Saturday, 14 November 2015

Gill: RIGOROUS Due Diligence Matters


"Doing due diligence" is not enough, David Gill points out (Friday, November 13, 2015, 'Rigorous Due Diligence Matters'). He points out the implications of the exposing of recently surfaced material found in the  Schinousa and the Becchina archives and despite that coming onto the market through 'reputable' (ahem) auction houses in Europe (including London) and North America.
at the time of acquisition there does not seem to have been documented and authenticated evidence that the objects had been circulating in the period before the 1970 UNESCO Convention. Oral histories and incomplete paperwork seem to have been acceptable (and can now be shown in some cases to have been falsified). The fact that this same material continues to surface on the market at very regular intervals suggests that some auction houses and dealers do not appear to be taking the matter seriously.

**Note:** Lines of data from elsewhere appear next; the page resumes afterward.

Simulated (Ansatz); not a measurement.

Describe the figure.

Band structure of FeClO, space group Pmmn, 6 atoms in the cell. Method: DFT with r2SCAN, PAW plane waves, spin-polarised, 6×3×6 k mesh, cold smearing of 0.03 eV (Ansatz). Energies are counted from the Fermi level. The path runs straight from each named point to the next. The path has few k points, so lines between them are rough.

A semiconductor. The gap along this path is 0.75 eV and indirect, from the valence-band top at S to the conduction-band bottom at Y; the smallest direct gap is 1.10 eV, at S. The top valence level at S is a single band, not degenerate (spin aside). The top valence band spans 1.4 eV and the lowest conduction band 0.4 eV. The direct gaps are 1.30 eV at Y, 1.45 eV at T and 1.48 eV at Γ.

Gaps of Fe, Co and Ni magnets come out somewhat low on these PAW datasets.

In the light of "continuing concerns about the potential for material derived from some of Rome's eastern provinces to be surfacing on the market at the present time", he asks:
To what extent have the due diligence processes been tightened? What safeguards have been put in place to ensure that the paperwork was been checked? The due diligence process for antiquities needs to be sufficiently rigorous to prevent so-called illicit material from entering the market.
The antiquities market of the 21st century cannot continue to function as if it were still the nineteenth. I do not see any cogent arguments saying otherwise from the carelessly-acquiring, document-dodging, document-discarding and docuement-losing part antiquities market, do you?